New Java 2D engine, replacing JOGL/Swogl

JOGL and Swogl are both great libraries, bringing the power of OpenGL to the Java desktop. However, we have experienced problems when it comes to high quality text rendering. OpenGL does not support text rendering at all. But JOGL provides some experimental workarounds, some of them looking quite promising (like the GPU accelerated Text Demo). Nevertheless we wanted to switch to a much more stable graphics library to minimize the effort of graphics programming and spend more time for music notation issues.

We had a look on JavaFX, which also looks promising, but still has a long way to go to be ready for read world-applications. Qt is great, but the Qt Java binding is outdated and more or less dead. One evening when we tried Java 2D / AWT again, we were surprised by its speed. Back in the days when we began to work on Zong!, it was incredibly slow, but its performance has been greatly improved in Java 6 (and maybe 7). Now we are able to paint pages with about 1500 musical symbols (SVG paths) with about 30 frames per second! Welcome back, AWT 🙂

Here is a new screenshot of the Zong! Editor, showing some symbols and text, which are now rendered sharply at each zoom level:

scr-editor-2013-01-09

11 thoughts on “New Java 2D engine, replacing JOGL/Swogl

  1. Ivan

    I was thinking of using JavaFX for a similar purpose. What problems did you find with it, besides it being relatively new?

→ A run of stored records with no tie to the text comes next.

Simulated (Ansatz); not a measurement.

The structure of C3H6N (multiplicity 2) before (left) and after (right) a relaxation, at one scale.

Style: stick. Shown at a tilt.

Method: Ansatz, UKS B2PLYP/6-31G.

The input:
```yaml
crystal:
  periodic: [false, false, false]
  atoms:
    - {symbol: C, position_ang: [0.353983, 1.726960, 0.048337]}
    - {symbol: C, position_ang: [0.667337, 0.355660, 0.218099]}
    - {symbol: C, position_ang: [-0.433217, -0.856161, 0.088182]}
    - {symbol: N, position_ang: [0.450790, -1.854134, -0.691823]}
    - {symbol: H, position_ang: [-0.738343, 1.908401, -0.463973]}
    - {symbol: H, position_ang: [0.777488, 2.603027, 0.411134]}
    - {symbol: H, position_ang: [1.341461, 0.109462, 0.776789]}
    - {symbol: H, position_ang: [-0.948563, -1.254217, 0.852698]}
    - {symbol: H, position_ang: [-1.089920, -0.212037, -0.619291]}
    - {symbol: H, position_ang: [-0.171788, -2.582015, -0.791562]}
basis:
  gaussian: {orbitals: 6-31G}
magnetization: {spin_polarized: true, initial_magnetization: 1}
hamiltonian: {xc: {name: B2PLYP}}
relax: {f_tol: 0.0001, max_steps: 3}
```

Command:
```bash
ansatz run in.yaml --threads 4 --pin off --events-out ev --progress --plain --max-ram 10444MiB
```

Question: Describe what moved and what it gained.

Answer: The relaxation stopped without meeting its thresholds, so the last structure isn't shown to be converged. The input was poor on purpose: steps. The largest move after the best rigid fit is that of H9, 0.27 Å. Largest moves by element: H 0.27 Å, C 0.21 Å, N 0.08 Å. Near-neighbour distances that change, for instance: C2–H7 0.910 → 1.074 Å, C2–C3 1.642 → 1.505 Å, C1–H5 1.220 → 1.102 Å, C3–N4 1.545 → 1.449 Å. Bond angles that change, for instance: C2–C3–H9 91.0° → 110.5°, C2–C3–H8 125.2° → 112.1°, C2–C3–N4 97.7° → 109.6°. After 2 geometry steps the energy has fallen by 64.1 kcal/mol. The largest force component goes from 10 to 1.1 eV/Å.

    And any timeline for Zong Editor or Viewer being open-sourced?

    Reply
  2. Andi

    Hi Ivan. JavaFX is currently no option for many reasons. It lacks support for a number of GUI components, there is no support for drawing paths (musical symbols), there is no support for printing (on the other side we can reuse our Java2D graphics engine for both printing and exporting into PDF!), it is slower than Swing, it is highly experimental and untested, and so on. It may be a good successor for Swing in the future, but I’m quite sure it will not be useful for Zong! within the next two years at least.
    There is no timeline for open-sourcing the Zong! Editor yet (Zong! Viewer is open source already!). Maybe we will do that in summer, but it depends on my other projects which are financing the work on Zong!.

    Reply
  3. Ivan

    Thanks for the info! By drawing paths, do you mean SVG files?JavaFX has limited SVG capabilities in the SVGPath class and converters such as the svg_to_fxml_converter in e(fx)clipse, Batik, and svgsalamander.

    Reply
  4. Andi

    The main problem is, that I am tired of using experimental techniques. I really want to focus on music notation and not on GUI framework issues. However, SVGPath looks interesting. Do you know any demo application using it?

    Reply
  5. Andi

    Thanks for the links. Yes, I’d like to stay in touch with you about your progress with JavaFX in your app 🙂 The mail address you mentioned above is correct.

    Reply
  6. Anonymous

    Your post is not very accurate about JOGL 2.0, it has several text renderers and anyway, lots of 3D engines using it has their own text renderers. Your software is now bound to AWT which is a bad piece of news if you plan to support Android or iOS one day.

    Reply
  7. Andi

    I don’t need several text renderers. I need a single one that is good. JOGL’s text renderers are sufficient for games, but I think they are not made for programs dealing with lots of text and different fonts.
    Android is already supported and will be supported in the future. AWT is just one renderer, Android is another. iOS will be supported later by a (HTML-based) web viewer.